Instead, the Warriors doubled down on last week’s gutsy victory over Wests Tigers with a thrilling, character-filled 26-22 defeat of Manly at a soaked Brookvale Oval. It secured the club’s first consecutive wins of 2020, its first win against the Sea Eagles in Australia since 2009…and kept the thought-to-be extinguished finals flame flickering.

The Warriors rocketed out of the blocks in each half before being reeled in during the sin-bin spells of Karl Lawton and Jack Hetherington. But seeing their twin 16-point leads being reduced to one-try gaps did not shake the underdogs’ resolve or composure.

Kodi Nikorima and Chanel Harris-Tavita passed their long-awaited audition as a halves combination with flying colours. Both laid multiple tries and kicked beautifully, while the duo – derided as ill-equipped of steering an NRL team – shared the responsibility of getting the team around the park superbly.
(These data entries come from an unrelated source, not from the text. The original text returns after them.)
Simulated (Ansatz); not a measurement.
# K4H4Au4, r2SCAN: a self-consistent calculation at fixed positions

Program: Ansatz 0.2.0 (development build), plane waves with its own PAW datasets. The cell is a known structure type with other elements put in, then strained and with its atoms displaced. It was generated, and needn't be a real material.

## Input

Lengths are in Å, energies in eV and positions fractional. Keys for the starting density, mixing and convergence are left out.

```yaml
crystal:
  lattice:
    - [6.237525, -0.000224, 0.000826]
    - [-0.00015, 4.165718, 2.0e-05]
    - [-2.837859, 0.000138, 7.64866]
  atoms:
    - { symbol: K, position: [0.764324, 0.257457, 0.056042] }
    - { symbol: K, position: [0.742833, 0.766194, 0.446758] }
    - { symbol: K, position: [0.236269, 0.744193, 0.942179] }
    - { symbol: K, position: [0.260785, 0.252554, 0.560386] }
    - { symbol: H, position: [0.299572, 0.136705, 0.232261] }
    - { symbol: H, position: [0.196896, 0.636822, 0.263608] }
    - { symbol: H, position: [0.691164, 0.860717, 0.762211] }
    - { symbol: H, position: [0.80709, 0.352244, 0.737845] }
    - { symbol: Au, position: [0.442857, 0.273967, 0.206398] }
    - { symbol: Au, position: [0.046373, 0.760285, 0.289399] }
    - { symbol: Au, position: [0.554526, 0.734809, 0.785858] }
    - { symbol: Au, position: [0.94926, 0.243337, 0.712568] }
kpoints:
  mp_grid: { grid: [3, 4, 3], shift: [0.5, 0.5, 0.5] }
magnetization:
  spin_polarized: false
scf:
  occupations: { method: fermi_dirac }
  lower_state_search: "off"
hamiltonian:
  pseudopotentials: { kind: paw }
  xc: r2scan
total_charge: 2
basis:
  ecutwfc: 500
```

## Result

The big wet made it near-impossible for any player to be perfect, but the back-three of Roger Tuivasa-Sheck, Patrick Herbert and George Jennings combined for over 550 metres and the wingers crossed for three tries between them, Peta Hiku scored and provided tries, and back-rowers Tohu Harris and Jazz Tevaga were immense on both sides of the ball.

The Warriors’ dream start was made possible by the tenacity of George Jennings and Chanel Harris-Tavita, who used the wet conditions to dump Daly Cherry-Evans over the sideline after the Manly skipper picked up the kick-off.

A repeat set, three set restarts and a penalty later, and Patrick Herbert producing a sensational diving effort to take an inch-perfect Kodi Nikorima kick on the full for the first try.

The visitors went 10-0 ahead thanks to a deft Harris-Tavita grubber, swooped upon by Eliesa Katoa.

The point-a-minute rampage continued in the 16th when loan winger George Jennings – enjoying space created by Katoa’s and Adam Pompey’s quick hands – step inside a swarm of Manly defenders, palming off Cherry-Evans and dotted down.

Bu the momentum swung when Karl Lawton was sin-binned for an early tackle on Sea Eagles lock Jake Trbojevic, who in all likelihood would have scored under the posts if not for the illegal interference.

The penalty try was denied by the Bunker but left centre Tevita Funa breezed through the 12-man defence soon afterwards to open Manly’s account.

The Warriors played the percentages to wind down the sin-bin clock, but they were unable to hold on and giant right centre Moses Suli powered through a stretched line from a scrum win to cut the deficit to six points.

With their team back to the full contingent, bad errors from Peta Hiku and Herbert coming out of danger went unpunished by the Sea Eagles’ equally sloppy attack.

Getting to halftime with any further damage was something of a mini-victory for the under-siege Warriors – and they earned a massive bonus seconds out from the siren on the back of a penalty. And it was their flighty right-edge combination atoning, Hiku standing up Funa to put Herbert away for an acrobatic put-down and a double.

A rollercoaster to get there, but 20-10 at halftime was more than satisfying.

Nikorima’s brilliant short kicking game ensured a start to the second half that matched the first. After first forcing a line dropout, the five-eighth threaded the ball through for Hiku to force the ball in heavy traffic.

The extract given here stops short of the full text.